Proposing as F13Target. The bug is regression and breaks curl's test-suite. minimal example available - see attachment #401229 [details]
*** Bug 577590 has been marked as a duplicate of this bug. ***
Using the minimal example, I stopped my debugger at prinit.c:807, displayed the called function and got the following sequence: (PRCallOnceFN) 0x73f9c50 <InitializeArenas> (PRCallOnceFN) 0x755e3b0 <softoken_LoadDSO> (PRCallOnceFN) 0x38f8e0 <freebl_LoadDSO> (PRCallOnceFN) 0x2dd650 <rng_init> (PRCallOnceFN) 0x2ea460 <init_blinding_params_list> (PRCallOnceFN) 0x75a1960 <error_once_function>
> (PRCallOnceFN) 0x2dd650 <rng_init> The crash happens here ^^^.
410 memset(bytes, 0, numBytes); (gdb) frame #0 rng_init () at drbg.c:410 (gdb) print &bytes $1 = (PRUint8 (*)[110]) 0xbffff06e (gdb) print numBytes $2 = 110
Created attachment 404788 [details] patch for nss-softokn The attached patch prevents NSS from crash. If I build nss-softokn with the patch applied, I am able to run NSS based applications through valgrind and the curl test-suite finally works!
Hmmm...The code looks correct. Bytes is 110 byte array and numBytes is 110 bytes long. The only thing I can think of is that we are larger than the stack that valgrind gives us. bob
(In reply to comment #8) > Created an attachment (id=404788) [details] > patch for nss-softokn > > The attached patch prevents NSS from crash. If I build nss-softokn with the > patch applied, I am able to run NSS based applications through valgrind and the > curl test-suite finally works! I can confirm that this patch stops valgrind from crashing. --Ben
(In reply to comment #9) > Hmmm...The code looks correct. Bytes is 110 byte array and numBytes is 110 > bytes long. The only thing I can think of is that we are larger than the stack > that valgrind gives us. Are you sure? 110 *bytes* of memory does not sound enough for stack overflow to me. The crash occurs always on the same line, no matter how huge is the stack leading to that point. I suspect binary incompatiblity among NSS libraries. Where can I get the latest tarballs from upstream? The URL should be IMO part of the specfile. Did I miss it somehow? Since nobody has been able to reproduce the crash out of NSS, I am reassigning the bug to nss-softokn for now.

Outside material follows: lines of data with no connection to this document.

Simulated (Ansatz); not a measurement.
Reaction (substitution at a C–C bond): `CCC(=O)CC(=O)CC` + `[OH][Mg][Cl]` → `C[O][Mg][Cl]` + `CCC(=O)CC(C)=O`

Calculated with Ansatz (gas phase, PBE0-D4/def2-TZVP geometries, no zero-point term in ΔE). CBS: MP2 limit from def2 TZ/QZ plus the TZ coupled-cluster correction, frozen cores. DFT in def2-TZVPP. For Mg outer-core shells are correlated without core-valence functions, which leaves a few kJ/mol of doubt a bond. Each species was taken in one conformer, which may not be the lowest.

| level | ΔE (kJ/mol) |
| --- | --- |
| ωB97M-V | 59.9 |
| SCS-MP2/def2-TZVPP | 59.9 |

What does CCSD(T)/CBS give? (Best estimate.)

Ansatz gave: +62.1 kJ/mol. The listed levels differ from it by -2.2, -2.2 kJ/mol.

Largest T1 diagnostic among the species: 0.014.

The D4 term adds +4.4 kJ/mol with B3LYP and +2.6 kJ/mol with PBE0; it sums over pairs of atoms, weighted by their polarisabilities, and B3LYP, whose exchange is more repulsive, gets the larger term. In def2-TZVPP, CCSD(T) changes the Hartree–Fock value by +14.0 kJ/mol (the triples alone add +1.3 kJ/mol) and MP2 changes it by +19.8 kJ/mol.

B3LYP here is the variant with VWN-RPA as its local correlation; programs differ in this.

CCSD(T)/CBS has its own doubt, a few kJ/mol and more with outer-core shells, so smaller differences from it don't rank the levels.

This is really a valgrind bug, it doesn't handle: 12cbd5: 66 66 2e 0f 1f 84 00 nopw %cs:0x0(%eax,%eax,1) 12cbdc: 00 00 00 00 instruction (it handles the 10 byte 0x66 0x2e 0x0f 0x1f 0x84 0 0 0 0 0 10 byte nop, but not the 11 byte one.
Thank you for looking into this! I don't see such instruction at memset-sse2.S:258. Does it mean that the crash occurs elsewhere and the bt is misleading? I was trying to reproduce the crash with memset() on its own - various pieces of memory, various alignments ... but no hit at all.
Created attachment 404845 [details] nops.c Testcase which covers hopefully all possible instructions used for alignments by gas when optimizing for various CPUs in 32-bit and 64-bit x86/x86_64 code (except for jmp insns that are used together with lots of nops after it). valgrind for x86_64 accepts all instructions, but 32-bit i?86 valgrind doesn't grok nopw %cs:0(%eax,%eax,1) with more than one data16 prefix.
Should be fixed in valgrind-3.5.0-15.{fc12,fc13,fc14}.
(In reply to comment #15) > Should be fixed in valgrind-3.5.0-15.{fc12,fc13,fc14}. I can confirm that this works against unpatched nss on F13 i686.
(In reply to comment #15) > Should be fixed in valgrind-3.5.0-15.{fc12,fc13,fc14}. Thanks! I can confirm the crash is gone on fc12. But I can't see any build for rawhide. Is there any schedule to build it?
Confirmed. valgrind works again on FC13/i686. Thanks
valgrind-3.5.0-15.fc13 has been submitted as an update for Fedora 13. http://admin.fedoraproject.org/updates/valgrind-3.5.0-15.fc13
valgrind-3.5.0-15.fc13 has been pushed to the Fedora 13 testing repository. If problems still persist, please make note of it in this bug report. If you want to test the update, you can install it with su -c 'yum --enablerepo=updates-testing update valgrind'. You can provide feedback for this update here: http://admin.fedoraproject.org/updates/valgrind-3.5.0-15.fc13
valgrind-3.5.0-16.fc13 has been pushed to the Fedora 13 testing repository. If problems still persist, please make note of it in this bug report. If you want to test the update, you can install it with su -c 'yum --enablerepo=updates-testing update valgrind'. You can provide feedback for this update here: http://admin.fedoraproject.org/updates/valgrind-3.5.0-16.fc13
valgrind-3.5.0-16.fc13 has been pushed to the Fedora 13 stable repository. If problems still persist, please make note of it in this bug report.